York U historian reveals the psychology behind Canada’s UFO reports

 

picture of prof imhotep

History Professor Edward Jones-Imhotep explains the paranoia around UFOs in 1950s Canada for the CBC in How Cold War anxiety and citizen science fuelled Canada’s massive UFO report files.

Jones-Imhotep says the fear of aliens or UFOs around the 50s in Canada was real and due, in part, to UFO stories and the immediate threat of attack from the Soviet Union.

"If you take a globe of the world in 1950 and you look down on the North Pole, you realize very quickly that the shortest line between the Soviet Union and the United States (passes over Canada)," he says.

During that period of time, there were many reports about unusual phenomena, likely caused by fear of the unknown in addition to a fear of aliens.

According to Jones-Imhotep, "it's the idea that perhaps they're aliens, perhaps (they) are extraterrestrials, but more threatening than that is just the idea that there are things that you don't know about — the things that you can't identify."

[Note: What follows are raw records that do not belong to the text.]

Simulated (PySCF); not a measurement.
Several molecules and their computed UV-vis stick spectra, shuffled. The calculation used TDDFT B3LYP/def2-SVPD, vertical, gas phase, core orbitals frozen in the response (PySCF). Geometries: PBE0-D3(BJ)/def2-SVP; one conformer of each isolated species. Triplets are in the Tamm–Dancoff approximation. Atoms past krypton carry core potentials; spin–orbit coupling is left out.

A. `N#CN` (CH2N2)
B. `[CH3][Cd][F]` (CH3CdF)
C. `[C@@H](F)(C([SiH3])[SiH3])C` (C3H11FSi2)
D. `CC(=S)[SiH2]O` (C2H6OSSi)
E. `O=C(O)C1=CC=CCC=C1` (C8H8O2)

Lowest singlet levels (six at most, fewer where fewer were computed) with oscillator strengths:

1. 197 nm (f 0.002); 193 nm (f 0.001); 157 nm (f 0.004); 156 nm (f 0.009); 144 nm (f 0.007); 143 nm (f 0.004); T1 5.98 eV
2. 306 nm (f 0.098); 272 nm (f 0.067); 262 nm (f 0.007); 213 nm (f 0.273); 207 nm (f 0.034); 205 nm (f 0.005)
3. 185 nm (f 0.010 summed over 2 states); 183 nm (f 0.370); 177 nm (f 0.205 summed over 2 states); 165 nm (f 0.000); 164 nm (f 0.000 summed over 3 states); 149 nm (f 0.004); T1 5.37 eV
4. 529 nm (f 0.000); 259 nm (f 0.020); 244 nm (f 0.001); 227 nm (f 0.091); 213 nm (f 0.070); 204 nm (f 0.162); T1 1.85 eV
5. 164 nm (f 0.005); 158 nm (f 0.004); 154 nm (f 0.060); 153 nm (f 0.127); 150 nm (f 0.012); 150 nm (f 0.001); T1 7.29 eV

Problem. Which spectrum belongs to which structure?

He adds that feelings towards a hostile foreign power such as the Soviet Union were easily transferred onto something like aliens, including a lot of the language used in fear of the Soviets being translated into fear of aliens and UFOs.

"They have hostile motives. They can't be trusted. They're up to these secret projects," he says.

For a better sense of the mindset of 1950s Canadians, you can visit a database run by the Library and Archives of Canada to find the 15,000 pages of documents describing UFO sightings from during the 50s up to the 1990s.